There is one particular problem for U.S. private foundations. They are required to spend 5% annually by a 1981 law, a rate considered sustainable in the early 1980s. With a 5% rule, Marston found there was only a 50% chance of keeping the entire $100 million and a 10% chance that the portfolio would fall to $26.4 million in two decades.

Two Decades Of Low Returns

Since the financial crisis, there has been widespread discussion about the markets experiencing lower returns going forward. The fact that equities have soared in the last decade makes lower returns going forward even more likely, according to numerous academics.

Recently, a wealthy family asked Marston to develop an investment policy statement. He surveyed four private banks on what sort of investment returns they expected over the next 20 years. Many investment firms like to view the world through rose-colored glasses for marketing purposes, so the Wharton professor approached four private banks without brokerage arms.

The results were “sobering.” In nominal terms, the four firms expected bonds to return 3.4% to 3.6% and stocks to generate between 4.4% and 7.2%. After being adjusted for a 2% expected inflation rate, fixed-income returns fell to a 1.4% to 1.6% range, while equities fell to a 2.4% to 5.1% range. The latter represents a major decline from historical real returns of 7.0%.

As Marston noted, bond yields have fallen to the point where they can’t possibly offer healthy returns going forward. Yale University’s endowment has slashed its expected real return on bonds to 0.5%.

But why is there such a subdued outlook for equities, with the most optimistic private bank predicting real returns of 5.1%? Marston postulated that these institutions are simply taking the experience of the last two decades and projecting them into the future.

For the 20 years ended in December 2017, the S&P 500 returned 4.9% in real terms, compared to 7.1% for the entire 1951-2018 period. The two-decade period starting in 1998 encompassed two recessions and two bear markets with drops exceeding 50% in the S&P 500. There have only been two other corrections of that magnitude in the past century.

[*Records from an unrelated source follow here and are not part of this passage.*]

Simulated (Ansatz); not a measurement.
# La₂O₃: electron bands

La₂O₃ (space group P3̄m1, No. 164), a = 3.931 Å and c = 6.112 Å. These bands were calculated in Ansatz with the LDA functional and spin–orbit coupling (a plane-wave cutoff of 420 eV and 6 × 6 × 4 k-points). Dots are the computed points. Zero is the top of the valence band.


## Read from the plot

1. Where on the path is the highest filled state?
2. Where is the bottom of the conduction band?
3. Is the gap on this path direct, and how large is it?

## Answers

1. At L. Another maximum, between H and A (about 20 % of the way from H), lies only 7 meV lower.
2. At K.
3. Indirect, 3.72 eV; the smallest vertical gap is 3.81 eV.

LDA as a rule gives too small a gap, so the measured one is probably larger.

Europe and Asia didn’t experience a dot-com bubble, yet their returns trailed American stocks by a wide margin over the last two decades. Marston split the EAFE index into European and Pacific groups; he found that Europe generated a 3.7% real return while the Pacific nations (Japan, Australasia, Hong Kong and Singapore) produced an even more anemic 3.1%.

American Exceptionalism

Why have American equities outperformed their foreign counterparts by a wide margin over two decades? Many industries of the future, like technology, e-commerce, biotech, nanotechnology and social media, are concentrated in the U.S.

Marston asked why we should expect things to change. Still, many very smart investors like Jeremy Grantham and Rob Arnott are confident they will outperform domestic equities for a sustained period like they did in the so-called Lost Decade from 2000 to 2009. “I have emerging markets in my portfolio, but I don’t see them as a savior,” Marston acknowledged.

Over the last three decades, however, emerging markets have zigged when the S&P 500 has zagged. Both emerging markets and real estate trounced the S&P 500’s paltry 1.4% return between 2001 and 2010, a decade in which the MSCI Emerging Markets Index returned 16.2% and the NAREIT index recorded a 10.2% on an annualized basis. So far in this decade, emerging markets have proved very disappointing while real estate has trailed the S&P 500 by 3%.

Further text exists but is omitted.